Taking Feedback Impersonally

Julie Zhuo
The Year of the Looking Glass
4 min readMar 20, 2017

This was first published on my mailing list The Looking Glass. Every week, I answer a reader’s question.

Photo by Garry Knight

What are some things that help you not take feedback on your work personally?

I recently had a situation where my team was re-doing something I had worked on for a couple weeks at the last minute because they thought it was not making sense. At that point we were all working on it together and I could tell that everyone had mutual respect and just wanted to end up with the best product possible, but some part of me couldn’t help but take it personally and feel completely incompetent. I was disappointed at my inability to detach my work from myself, and I wonder if this is even possible when it comes to a creative profession.

I’ve never met a designer who hasn’t struggled with this at some in their career. Never. For myself, I still vividly remember a particular critique where I was showing off some work for a notifications feature. I had come into the critique thinking I had a pretty clever solution, but instead of the rest of the room agreeing, my design proposal was eviscerated. I can still see the way one colleague shook his head and said, “it needs to be simple,” as if I had missed that memo and was instead trying to design it to be complex.

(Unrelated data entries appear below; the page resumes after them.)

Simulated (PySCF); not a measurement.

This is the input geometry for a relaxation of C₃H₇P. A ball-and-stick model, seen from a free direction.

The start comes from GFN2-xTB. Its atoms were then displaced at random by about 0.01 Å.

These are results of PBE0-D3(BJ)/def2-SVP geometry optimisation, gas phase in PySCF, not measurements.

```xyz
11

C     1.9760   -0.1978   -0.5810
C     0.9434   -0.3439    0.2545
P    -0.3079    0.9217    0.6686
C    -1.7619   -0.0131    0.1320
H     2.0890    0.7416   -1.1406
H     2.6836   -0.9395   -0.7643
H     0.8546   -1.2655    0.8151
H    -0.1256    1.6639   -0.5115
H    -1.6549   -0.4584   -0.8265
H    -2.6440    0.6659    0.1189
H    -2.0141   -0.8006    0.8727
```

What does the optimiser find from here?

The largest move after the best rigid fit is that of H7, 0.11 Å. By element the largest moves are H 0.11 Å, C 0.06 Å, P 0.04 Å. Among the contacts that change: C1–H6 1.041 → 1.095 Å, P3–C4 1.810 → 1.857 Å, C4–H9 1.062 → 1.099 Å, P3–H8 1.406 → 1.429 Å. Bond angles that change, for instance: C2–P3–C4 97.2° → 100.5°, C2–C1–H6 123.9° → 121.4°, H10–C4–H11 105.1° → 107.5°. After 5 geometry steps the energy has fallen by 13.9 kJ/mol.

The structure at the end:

That particular critique is burned into my memory because, of course, I felt horrible afterwards. Was I cut out to be a designer? Could I ever be good at this? I questioned every life decision I had ever made that had gotten me to this point, certain I had missed an important turn somewhere.

Happily, over the years I’ve learned that it *is* possible to take critical feedback (and, more broadly, failure) less personally. Of course I still feel disappointed when I fail, or when someone I respect tells me that what I’m doing feels off-track or isn’t going well. We all want to succeed and we all want the people we like to think well of us. But disappointment is different than self-doubt. It’s the difference between thinking: I could have done better and I’m incompetent so I’m not cut out for this. The former is about judging your performance on a particular task, and the latter is about judging your character. If you can stop doing the second thing, then critical feedback will not feel so personal.

So what are the best ways to do that? I have two suggestions:

Look at feedback with a growth mindset instead of a fixed mindset.

I feel like I mention mindset pretty much every week, but I’ve found it to be completely transformative in my thinking. Really, go and read Mindset by Carol Dweck if you haven’t already. A fixed mindset presumes that what you are capable of today is how capable you really are, which means every time you get critical feedback, you read it as a judgement on your person. Hey, this thing you did isn’t great gets translated to *I’m* not great. A growth mindset presumes that no matter where you are now, you can improve. If you believe that, then whenever someone tells you, Hey, this thing you did isn’t great, you think, Okay, that feedback was useful and it’ll help me do better next time. With a growth mindset, you start to crave feedback from as many people as possible, even critical feedback, because you realize it’s the fastest way for you to learn and improve.

Focus on your purpose and the work at hand.

There is a quote by Barack Obama from an interview with Humans of New York that I think about at least once a week, especially when I feel discouraged and frustrated. It’s one of the most powerful and comforting things to me:

“When is the time you felt most broken?”
“I first ran for Congress in 1999, and I got beat. I just got whooped. I had been in the state legislature for a long time, I was in the minority party, I wasn’t getting a lot done, and I was away from my family and putting a lot of strain on Michelle. Then for me to run and lose that bad, I was thinking maybe this isn’t what I was cut out to do. I was forty years old, and I’d invested a lot of time and effort into something that didn’t seem to be working. But the thing that got me through that moment, and any other time that I’ve felt stuck, is to remind myself that it’s about the work. Because if you’re worrying about yourself — if you’re thinking: ‘Am I succeeding? Am I in the right position? Am I being appreciated?’ — then you’re going to end up feeling frustrated and stuck. But if you can keep it about the work, you’ll always have a path. There’s always something to be done.”

Can you imagine Barack Obama going through that kind of failure? Can you imagine how that must have felt? Worse than that bad critique I went through, that’s for sure.

If I look beyond the critiques and product debates and the ups and downs of my day-to-day, what I am trying to do is build meaningful products that make the world more open and connected. So if I focus on that, and what it takes to get there, then that helps me get over myself and whatever’s going on in my head.

Barack Obama is right. There is always something to be done.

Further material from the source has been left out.